TOKYO --- Across the globe, defense industry players, military experts and potential adversaries are eagerly watching Japan's decision on its next mainstay fighter jet.
While Japan is still in the final selection process for a state-of-the-art combat plane for the Japan Air Self-Defense Force (JASDF), United States defense contractor Lockheed Martin's F-35 Joint Strike Fighter (JSF) is already seen as a clear front-runner, mainly due to its high-tech stealth capabilities.
Aiming to strengthen its efforts to win the multibillion-dollar contract, Lockheed Martin last week made a strong public appeal in Tokyo, saying it would license Japanese companies to perform engine assembly and manufacture major components if the F-35 were to be selected.
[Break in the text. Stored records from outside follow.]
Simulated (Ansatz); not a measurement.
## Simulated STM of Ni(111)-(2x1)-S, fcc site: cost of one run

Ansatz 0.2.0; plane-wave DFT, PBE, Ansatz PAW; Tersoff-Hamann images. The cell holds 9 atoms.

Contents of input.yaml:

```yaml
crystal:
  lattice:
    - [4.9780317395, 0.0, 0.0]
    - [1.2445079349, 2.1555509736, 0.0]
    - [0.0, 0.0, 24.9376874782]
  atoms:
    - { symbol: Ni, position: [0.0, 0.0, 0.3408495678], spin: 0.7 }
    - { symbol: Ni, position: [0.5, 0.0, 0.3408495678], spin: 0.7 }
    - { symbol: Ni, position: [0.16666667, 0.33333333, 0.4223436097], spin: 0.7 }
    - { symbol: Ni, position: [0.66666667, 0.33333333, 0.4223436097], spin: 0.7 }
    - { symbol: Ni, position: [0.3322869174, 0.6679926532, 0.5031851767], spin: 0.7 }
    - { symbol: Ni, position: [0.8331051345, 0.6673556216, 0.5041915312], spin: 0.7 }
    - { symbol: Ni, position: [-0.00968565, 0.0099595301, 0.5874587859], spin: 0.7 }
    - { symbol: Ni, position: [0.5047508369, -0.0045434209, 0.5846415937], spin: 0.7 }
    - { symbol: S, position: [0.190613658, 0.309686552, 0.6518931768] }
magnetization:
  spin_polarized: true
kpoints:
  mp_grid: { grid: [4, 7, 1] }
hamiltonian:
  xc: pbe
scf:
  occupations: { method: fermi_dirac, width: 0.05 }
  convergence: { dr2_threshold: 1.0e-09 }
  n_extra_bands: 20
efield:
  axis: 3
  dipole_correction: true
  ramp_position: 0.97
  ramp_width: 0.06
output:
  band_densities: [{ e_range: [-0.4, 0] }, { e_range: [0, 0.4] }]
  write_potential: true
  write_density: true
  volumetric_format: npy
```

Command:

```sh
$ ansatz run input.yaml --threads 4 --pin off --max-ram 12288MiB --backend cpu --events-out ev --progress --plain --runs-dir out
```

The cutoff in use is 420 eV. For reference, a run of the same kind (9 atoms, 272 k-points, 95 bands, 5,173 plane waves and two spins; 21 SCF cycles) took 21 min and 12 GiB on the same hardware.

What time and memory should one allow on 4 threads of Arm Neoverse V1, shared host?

The F-35 has been developed jointly by nine nations: the US, Britain, the Netherlands, Italy, Canada, Norway, Denmark, Australia and Turkey. Potential buyers of this stealth fighter currently include Israel, Singapore, Japan and South Korea.
"We received US government approval to offer Japan, the first country outside the partnership, a very robust industrial opportunity," John Balderston, the director for Lockheed's Japan F-35 Campaign, told reporters on October 6 in a Tokyo hotel where the company was displaying a one-seater flight simulator of the warplane for media.
Asked about what the company could offer Japanese firms, Balderston said, "Final assembly and checkout of the airplane, manufacture of major components, engine assembly, integration and test, depot-level sustain, modification, repair and overhaul, and upgrade capabilities."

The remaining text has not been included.